Ambient occlusion, is it possible?

Hi, sorry for bump, is there anyway to get correct AO?
I think Racer MUST have it, i've tried stereo's files but it give me an black and white game :/
Thanks :)
 
Yes you can make it work, I'm pretty sure Stereo mentions how.

But the FPS hit is pretty high and it doesn't look so great yet either.

On balance of this effect and seeing what other game engines do, I think a 2nd uv channel on the DOF format would make more difference for content as we could then bake 'easy' AO into textures (when I say 'easy' I mean auto-unwrap takes 5 minutes kinda AO)
It looks like Forza use that for cars, and no doubt tracks, and it looks fine in practice. Just don't go trying to edit the AO map manually haha :D

Dave
 
Yeah, the effect of live AO is fairly subtle. Might be worth it if everyone had a lot more GPU power but there are other ways to boost graphics quality (try setting shadowmaps to 2048^2, and live envmaps to 6 sides per frame) with AO baked into the car textures.

I don't know if I uploaded working non-black&white shaders. I didn't have it working for long.

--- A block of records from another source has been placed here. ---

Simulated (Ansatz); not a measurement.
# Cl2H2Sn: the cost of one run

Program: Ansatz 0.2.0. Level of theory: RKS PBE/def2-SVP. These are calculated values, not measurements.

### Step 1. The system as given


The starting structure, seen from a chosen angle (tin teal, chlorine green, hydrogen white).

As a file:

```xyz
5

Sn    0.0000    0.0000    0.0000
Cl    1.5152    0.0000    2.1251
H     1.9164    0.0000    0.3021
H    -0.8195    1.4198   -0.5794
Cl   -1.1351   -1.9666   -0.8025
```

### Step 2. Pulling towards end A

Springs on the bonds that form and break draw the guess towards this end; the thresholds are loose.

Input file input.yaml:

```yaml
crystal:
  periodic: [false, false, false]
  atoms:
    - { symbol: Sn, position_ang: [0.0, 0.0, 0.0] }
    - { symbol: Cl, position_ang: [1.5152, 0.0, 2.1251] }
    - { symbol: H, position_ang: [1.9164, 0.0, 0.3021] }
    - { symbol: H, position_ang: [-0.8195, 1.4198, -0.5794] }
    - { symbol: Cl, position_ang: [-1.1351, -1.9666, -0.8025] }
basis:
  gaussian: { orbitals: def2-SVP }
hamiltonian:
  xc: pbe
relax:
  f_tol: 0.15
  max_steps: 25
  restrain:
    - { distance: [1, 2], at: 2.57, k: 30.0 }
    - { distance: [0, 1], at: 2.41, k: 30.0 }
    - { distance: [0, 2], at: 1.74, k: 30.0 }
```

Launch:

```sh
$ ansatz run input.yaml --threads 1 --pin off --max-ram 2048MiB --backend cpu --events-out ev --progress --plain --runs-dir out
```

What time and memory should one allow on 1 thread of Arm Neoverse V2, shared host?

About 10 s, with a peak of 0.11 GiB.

Assetto Corsa definitely uses baked AO on cars to good effect; most of what makes the cars look so good is that texture IMO. And they went a pretty sensible route on textures; there's the UV coordinates mapped to AO and details (bolts, trim, etc.) and a second tiled texture containing the paint colour and specular map (so they can have metallic flake). The alpha map on the first texture controls mixing in of the paint colour.

I've been thinking about retiring my 460GTX and getting a 670 or 680; apparently bitcoins got more valuable so I have some spending money.
 
So AC is running a normal unwrap say 2048x2048 with AO and details on it etc, and then the alpha masks out where the main body paint is, which is actually a tiled fragment of the colour and specular flake...?

So where is the AO stored for the body paint, or is the rgb channel used for the AO intensity?

So then does the whole shader share the same gloss value, or is there a gloss map too?

Sounds good, but the whole metallic flake thing is over-egged in my view.

Except for a few special after market coats I never really see the flakes, I only see the end result of them which is a soft specular reflection.
By the time I can see flakes, I'm also gonna see the wavy lacquer and other subtle details that are excessive to display on a real-time model any way.

Cheap effect to add though so I guess that is why they do it... but I hate to say it's not something I'm excited about... I'd rather they do what you did Stereo with the occlusion of the envmap for interior chrome materials etc... the AC interiors reflect the road in the chrome hehe :D

Dave
 
So AC is running a normal unwrap say 2048x2048 with AO and details on it etc, and then the alpha masks out where the main body paint is, which is actually a tiled fragment of the colour and specular flake...?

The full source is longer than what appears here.